Deep Learning with Torch¶

Credits: Soumith Chintala, Nicholas Leonard, Tyler Neylon, Adam Paszke

What is Torch?¶

Torch is a scientific computing framework based on Lua[JIT] with strong CPU and CUDA backends.

Strong points of Torch:

Efficient Tensor library (like NumPy) with an efficient CUDA backend
Neural Networks package -- build arbitrary acyclic computation graphs with automatic differentiation
- also with fast CUDA and CPU backends
Good community and industry support - several hundred community-built and maintained packages.

http://torch.ch
https://github.com/torch/torch7/wiki/Cheatsheet

Introduction - Lua¶

Lua is pretty close to javascript.
- variables are global by default, unless local keyword is used
Only has one data structure built-in, a table: {}. Doubles as a hash-table and an array.
1-based indexing.
foo:bar() is the same as foo.bar(foo)

Strings, numbers, tables¶

a = 'hello'

print(a)

b = {}

b[1] = a

print(b)

b[2] = 30

for i=1,#b do -- the # operator is the length operator in Lua (for LISTS ONLY)
    print(b[i])
end

If-Else¶

num = 40
if num == 40 then
  print('40')
elseif num ~= 40 then  -- ~= is not equals.
  print('not 40')
end

Functions¶

function fib(n)
  if n < 2 then return 1 end
  return fib(n - 2) + fib(n - 1)
end

-- Closures
function adder(x)
  -- The returned function is created when adder is
  -- called, and remembers the value of x:
  return function (y) return x + y end
end

Tables¶

a = {1, 2, ['a'] = 3}

a = {1, 2, a = 3, print = function(self) print(self) end}

a:print()

b = {1 = 'c'}

b

Metatables and Metamethods¶

Metatables allow us to change the behavior of a table. For instance, using metatables, we can define how Lua computes the expression a+b, where a and b are tables.
Values of __add, __index, ... are called metamethods.
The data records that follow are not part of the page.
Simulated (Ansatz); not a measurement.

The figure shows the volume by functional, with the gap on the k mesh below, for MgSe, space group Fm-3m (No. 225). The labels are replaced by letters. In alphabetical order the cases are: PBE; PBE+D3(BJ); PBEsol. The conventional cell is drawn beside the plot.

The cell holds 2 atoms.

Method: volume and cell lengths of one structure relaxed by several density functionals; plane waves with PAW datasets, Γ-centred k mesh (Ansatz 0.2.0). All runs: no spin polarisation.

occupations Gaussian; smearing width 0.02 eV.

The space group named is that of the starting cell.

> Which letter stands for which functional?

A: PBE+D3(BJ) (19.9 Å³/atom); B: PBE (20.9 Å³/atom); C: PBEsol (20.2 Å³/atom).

f1 = {a = 1, b = 2}  -- Represents the fraction a/b.
f2 = {a = 2, b = 3}

metafraction = {}
function metafraction.__add(f1, f2)
  sum = {}
  sum.b = f1.b * f2.b
  sum.a = f1.a * f2.b + f2.a * f1.b
  return sum
end

setmetatable(f1, metafraction)

f1 + f2

-- An __index on a metatable overloads dot lookups
defaultFavs = {animal = 'gru', food = 'donuts'}
myFavs = {food = 'pizza'}
setmetatable(myFavs, {__index = defaultFavs})
print(myFavs.animal)

Direct table lookups that fail will retry using the metatable's __index value, and this recurses.

Classes¶

Classes aren't built in; there are different ways to make them using tables and metatables.

Dog = {}                                   -- 1.

function Dog.new()                         -- 2.
  newObj = {sound = 'woof'}                -- 3.
--   self.__index = self                      -- 4.
  return setmetatable(newObj, {__index = Dog})        -- 5.
end

function Dog:makeSound()                   -- 6.
  print('I say ' .. self.sound)
end

mrDog = Dog:new()                          -- 7.
-- mrDog['sound']
mrDog:makeSound()                          -- 8.
-- print(mrDog['sound'])

Dog acts like a class; it's really a table.
function tablename:fn(...) is the same as function tablename.fn(self, ...). The : just adds a first argument called self. Read 7 & 8 below for how self gets its value.
newObj will be an instance of class Dog.
self = the class being instantiated. Often self = Dog, but inheritance can change it. newObj gets self's functions when we set both newObj's metatable and self's __index to self.
Reminder: setmetatable returns its first arg.
The : works as in 2, but this time we expect self to be an instance instead of a class.
Same as Dog.new(Dog), so self = Dog in new().
Same as mrDog.makeSound(mrDog); self = mrDog.

Tensors¶

https://github.com/torch/torch7/blob/master/doc/tensor.md

Tensors are the main class of objects used in Torch 7:

An N-dimensional array that views an underlying Storage (a contiguous 1D-array)
Different Tensors can share the same Storage
Different types : FloatTensor, DoubleTensor, IntTensor, CudaTensor, and so on
Implements most Basic Linear Algebra Sub-routines (BLAS)
Supports random initialization, indexing, transposition, sub-tensor extractions, and more
Most operations for Float/Double are also implemented for Cuda Tensors (via cutorch)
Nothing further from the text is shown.